MUCH TO my surprise, the first non-traditionalist writer to weigh in with a review of Work of Human Hands (albeit brief) was a liturgist who actually had a hand in creating the New Mass.
Rev. Mathias Augé, a Claretian priest and liturgical scholar, worked in the 1960s for Consilium, the Vatican agency headed by Rev. Annibale Bugnini that was charged with the task of overhauling the liturgy. Fr. Augé assisted Consilium Study Group 18b, which revised the orations — the variable prayers in the Missal that change according to the liturgical feasts and seasons.
In particular, Fr. Augé was responsible for rewriting the collects (opening prayers) for the temporal cycle of the liturgical year (the seasons of Advent, Christmas, Lent, etc.).
In Chapter 9 of Work of Human Hands, I cite Fr. Augé’s own commentary on his work, “Le Collete del Proprio del Tempo nel Nuovo Messale” (Ephemerides Liturgicae 84 [1970], 275-98) in which he explains how the reformers sought to eliminate from the collects various concepts “of little relevance to the mentality of modern man.” These concepts, he explained, included punishment for sin, divine anger or wrath, damnation, eternal punishment, etc. — a category he and the other reformers referred to as “negative theology.”
I used his article, and that of Bugnini’s assistant, Rev. Carlo Braga CM, as a starting point for analyzing how Fr. Augé and his collaborators at Consilium applied this principle to the liturgical texts they created for the Missal of Paul VI.
I was therefore very interested to read Fr. Augé’s commentary on Work of Human Hands. It is entitled “A Polemic against the Missal of Paul VI,” and was posted on his blog, Liturgia Opus Trinitatis, on October 27, 2010:
In 1982 those who had worked on the post-Vatican II liturgical reforms with Archbishop A. Bugnini presented the bishop with a collection of studies on the reform entitled Liturgy: A Divine and Human Work. Nearly thirty years later, the Rev. Anthony Cekada has published a book critical of the Mass of Paul VI entitled Work of Human Hands. The title itself is an open polemic against the Pauline reform — as if it were nothing more than the product of human scheming.
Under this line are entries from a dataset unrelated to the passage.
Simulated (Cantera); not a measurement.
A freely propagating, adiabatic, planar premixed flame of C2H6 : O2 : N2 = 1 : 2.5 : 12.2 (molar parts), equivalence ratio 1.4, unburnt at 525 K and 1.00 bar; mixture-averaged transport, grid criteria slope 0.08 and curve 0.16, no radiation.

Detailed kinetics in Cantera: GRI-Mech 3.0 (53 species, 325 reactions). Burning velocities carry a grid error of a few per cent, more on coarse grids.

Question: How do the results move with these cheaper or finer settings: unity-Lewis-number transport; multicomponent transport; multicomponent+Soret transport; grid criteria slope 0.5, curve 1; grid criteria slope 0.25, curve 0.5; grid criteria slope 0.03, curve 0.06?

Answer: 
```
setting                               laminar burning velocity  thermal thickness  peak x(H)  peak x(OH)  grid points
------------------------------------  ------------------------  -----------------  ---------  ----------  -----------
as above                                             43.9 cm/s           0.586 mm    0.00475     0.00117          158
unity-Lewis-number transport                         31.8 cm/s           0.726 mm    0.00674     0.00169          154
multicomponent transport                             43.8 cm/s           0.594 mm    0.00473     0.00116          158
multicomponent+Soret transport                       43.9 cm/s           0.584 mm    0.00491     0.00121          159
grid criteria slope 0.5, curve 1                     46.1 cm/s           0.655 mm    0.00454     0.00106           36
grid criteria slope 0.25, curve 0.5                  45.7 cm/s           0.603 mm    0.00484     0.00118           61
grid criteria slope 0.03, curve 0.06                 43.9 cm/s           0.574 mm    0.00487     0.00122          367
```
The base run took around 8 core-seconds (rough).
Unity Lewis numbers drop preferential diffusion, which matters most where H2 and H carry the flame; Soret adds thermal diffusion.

I thank the publishers who have sent me this hefty volume of 445 pages with notes and references. I started leafing through it with interest, but I realized very quickly that the book is more than a “Theological Critique of the Mass of Paul VI,” as the subtitle says. It is a voluminous polemic [un voluminoso pamphlet] that aggressively defames the Pauline reform. It takes just a few examples to understand this:
“The changes made in the prayers of the Missal of Paul VI have been made to destroy Catholic doctrine” (p. 245).
“The Lectionary of the Mass of Paul VI is a gigantic fraud” (p. 274).
“The only victim offered in the new presentation of the gifts is the Catholic doctrine — a ‘living sacrifice’ to ecumenism in a rite reeking not of oblation, but of Luther and Teilhard de Chardin” (p. 304).
The title of Chapter 12 reads: “The Eucharistic Prayer: Deplorable Impoverishment” (p. 305).
The title of Chapter 13: “The Communion Rite: Impiety in Action.”
The author shows himself a true disciple of Archbishop Marcel Lefebvre, who ordained him a priest in 1977. I thank him anyway for the four times that he deigned to mention one of my studies (in a critical way, of course). Bear in mind, though, that I do not belong to [the Masonic lodges] P2 or P3, as the author suggests when he writes of “Augé and company” (p. 222); I have my way of evaluating things, and I express it sincerely. Works like this sadden me because they show the arrogance with which some set themselves up as defenders of tradition (theirs) and teachers of doctrine in the Church of God.
In response, I posted on Fr. Augé’s blog the following comments:
Please excuse me for writing in English, rather that in your sonorous and poetic language.
First of all, the English phrase “Augé and company” is merely an American colloquialism, and did not suggest any Masonic affiliation.
I wish that Fr. Augé had not merely denounced my conclusions, but instead addressed the evidence I presented for them.
In the matter of the orations in the Missal of Paul VI, for instance, I cited several hundred passages where the language had been changed in order to eliminate references to miracles, the true Church, heresy, the merits of the saints and what Fr. Augé himself called “negative theology” — Catholic teachings that modern man finds offensive: hell, contempt for the world, punishments for sin, divine wrath, etc.
Surely the elimination of such concepts from the lex orandi [law of praying] harms Catholic doctrine.
Similar procedures were followed with the new lectionary. It was presented by the reformers as “more Scripture.” But the revisers eliminated, passed over, relocated, or made optional many verses “modern man” would find “difficult.” I provide many citations to the new lectionary to demonstrate this.
If one disputes my conclusion that the lectionary is a “gigantic fraud,” one should at least deal with my evidence.
As for “deplorable impoverishment,” the expression comes not from me, but from Mgr. Bugnini, who used it to describe the unvarying use of the Roman Canon throughout the centuries, rather than multiple Eucharistic Prayers (p. 313).
Fr. Augé (understandably) disagrees with my conclusion that the reform was a bad thing. But leaving that aside, he and others should at least give a fair hearing to my evidence that the changes in the prayers and ceremonies of the Mass introduced by Paul VI and Consilium represent a substantial theological shift for the lex orandi.
After all, even a liturgical scholar on the “progressive” side of the reform like Jesuit Father John Baldovin has stated that “the reformed liturgy does represent a radical shift in Catholic theology and piety” (p. 4). If Father Baldovin and I draw the same conclusion from the examining the new rite, perhaps there is more to my argument than just polemics.
Thank you, Father and readers, for your patience!
Those who reformed the Mass told us they were changing its “doctrinal content.” That they actually did so is verified by comparing the texts and rites of the old Mass with the new.
It is therefore unreasonable for the reformers to claim that Catholics who discover this years later and object to the results are merely engaging in “polemic.”